Principle of energies of partial motions for mechanical, electrical and electromechanical holonomic systems with multiple degrees of freedom

The purpose of this research is to formulate and prove the principle of energy of partial subsystems for mechanical, electrical, and electromechanical holonomic systems with time-independent constraints, as well as the development of a simple method to derive equations of motion for such systems. This principle is helpful in giving short courses of theoretical mechanics to students who know only the basic principle of energy and the D'Alembert principle.
Two issues are covered in this paper: firstly, the formulation of the principle of energies for interacting mechanical partial subsystems, including the proof of the theorem, and, finally, the application of the developed method for mechanical, electrical, and electromechanical systems.

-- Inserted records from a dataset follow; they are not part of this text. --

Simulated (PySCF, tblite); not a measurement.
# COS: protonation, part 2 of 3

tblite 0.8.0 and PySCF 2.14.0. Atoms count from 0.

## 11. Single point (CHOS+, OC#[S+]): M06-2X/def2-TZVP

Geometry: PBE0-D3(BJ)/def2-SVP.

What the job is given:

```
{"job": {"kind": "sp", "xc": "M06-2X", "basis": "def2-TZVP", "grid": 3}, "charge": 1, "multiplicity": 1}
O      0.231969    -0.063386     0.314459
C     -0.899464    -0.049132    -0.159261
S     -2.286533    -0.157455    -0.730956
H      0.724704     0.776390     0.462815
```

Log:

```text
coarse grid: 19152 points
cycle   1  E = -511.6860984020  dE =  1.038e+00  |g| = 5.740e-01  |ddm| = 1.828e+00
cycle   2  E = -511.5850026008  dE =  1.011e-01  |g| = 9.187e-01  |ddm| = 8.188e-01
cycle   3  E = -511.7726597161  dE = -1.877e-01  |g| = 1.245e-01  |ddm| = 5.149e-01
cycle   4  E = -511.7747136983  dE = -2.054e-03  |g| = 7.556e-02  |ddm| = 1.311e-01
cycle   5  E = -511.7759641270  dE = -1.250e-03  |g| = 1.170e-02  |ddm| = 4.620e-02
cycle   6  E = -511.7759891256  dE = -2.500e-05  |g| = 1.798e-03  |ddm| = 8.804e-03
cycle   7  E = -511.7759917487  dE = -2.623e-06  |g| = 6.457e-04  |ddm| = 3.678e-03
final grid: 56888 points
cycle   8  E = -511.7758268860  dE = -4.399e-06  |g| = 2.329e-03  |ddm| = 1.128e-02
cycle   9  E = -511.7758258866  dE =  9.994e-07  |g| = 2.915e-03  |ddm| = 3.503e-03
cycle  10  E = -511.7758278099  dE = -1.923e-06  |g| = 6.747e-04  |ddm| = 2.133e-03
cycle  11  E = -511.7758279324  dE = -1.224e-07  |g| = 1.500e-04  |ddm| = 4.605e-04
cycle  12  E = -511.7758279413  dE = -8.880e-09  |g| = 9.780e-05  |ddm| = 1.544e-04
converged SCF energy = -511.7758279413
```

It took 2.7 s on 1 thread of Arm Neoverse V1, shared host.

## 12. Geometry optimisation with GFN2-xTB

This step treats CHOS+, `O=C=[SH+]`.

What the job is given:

The energy principle is developed using the D'Alembert principle for partial motions of the system when deriving kinetic and power balance equations. For electrical and electromechanical systems, the principle is based on the first electromechanical analogy of Maxwell's postulate and Kirchhoff 's laws.
As examples, the principle allowed obtaining equations of motion of mechanical systems with three degrees of freedom: rotation of a disk on an elastic shaft, dynamics of a vibration table, an electrical system with two cyclic currents connected through a resistor, and an electromechanical system of the acceleration sensor.